Managing severe ADD meant every five minutes of Antwan’s day was scheduled and the schedule was printed and taped to walls in every room of the house. Institutionalization means that Antwan was incapable of initiating and completing the simplest of tasks without staff prompting. He could not brush his teeth without direction and supervision. He could not set the table, get dressed, or eat dinner without direction and supervision. In Antwan’s case, attention deficit disorder seemed to apply equally to his vast need of our attention and to his almost complete inability to focus his own. This combination would demand every ounce of energy the Lover and I possessed.
In the group home, Antwan and the other boys would work to contract. Behaviours were charted and if the kids managed to keep it together, they could earn a CD or a movie pass. Working to contract meant that as Antwan worked through his intensely structured day, he was able to approach his posted schedule and check off tasks completed with appropriate behaviours, eventually compiling enough check marks to earn the coveted contract item.

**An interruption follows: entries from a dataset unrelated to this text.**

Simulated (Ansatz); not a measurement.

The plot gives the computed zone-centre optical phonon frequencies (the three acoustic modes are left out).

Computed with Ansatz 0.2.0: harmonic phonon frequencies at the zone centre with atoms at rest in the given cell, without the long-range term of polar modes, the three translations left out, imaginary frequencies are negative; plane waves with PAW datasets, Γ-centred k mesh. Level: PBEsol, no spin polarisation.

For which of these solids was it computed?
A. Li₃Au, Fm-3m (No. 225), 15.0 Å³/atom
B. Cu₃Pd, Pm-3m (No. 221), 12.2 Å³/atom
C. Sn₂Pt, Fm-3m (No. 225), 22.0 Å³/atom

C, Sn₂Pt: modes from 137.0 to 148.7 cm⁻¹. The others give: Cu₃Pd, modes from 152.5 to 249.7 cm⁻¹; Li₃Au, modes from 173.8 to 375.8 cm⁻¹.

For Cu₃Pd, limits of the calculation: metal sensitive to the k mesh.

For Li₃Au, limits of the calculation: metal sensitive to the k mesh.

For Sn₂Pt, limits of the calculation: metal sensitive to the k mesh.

Antwan arrived in our home seven days before Halloween and that meant Antwan would be obsessed with Halloween day and night until it came to pass. In fact, he’d already been obsessed with it for the past four weeks. Antwan, who had craved dressing in women’s clothes his entire life, had only ever been given this one day a year in which he was allowed, with public indulgence, to express his gender. One day a year of release from the pressure cooker of social convention. All that tension.
Antwan’s obsession with Halloween gave us a bargaining point. Antwan would work to earn Halloween. And he would earn it piece by piece. Shoes. Stockings. Dress. Wig. But working to contract is dependent upon a certain amount of sustained attention. Halloween was still a week away. Seven days, with each day made up of one thousand, four hundred and forty minutes. Schedule that.
We were lucky enough to live in the Mission District of San Francisco where Antwan shared with the Latino community a love of glamorous, cheap extravagance—sequins, crepe, satins, and bows. At the Mission Thrift Store, Antwan and I found a size eighteen, light pink, heavy satin ball gown that likely came from a Mission High School graduation ceremony but could have just as easily been lifted directly from the pages of “Cinderella.” The dress bore a heavy full skirt, scoop neck, pearl buttons all the way down the back, and tiny pink satin bows sewn onto the shoulders. Attached to the dress with a safety pin was a pair of elbow-length white satin gloves. From the wig store just down the street, we bought a long, black, straight wig; from the dollar store, a diamond tiara; and from Payless Shoes, size twelve silver pumps.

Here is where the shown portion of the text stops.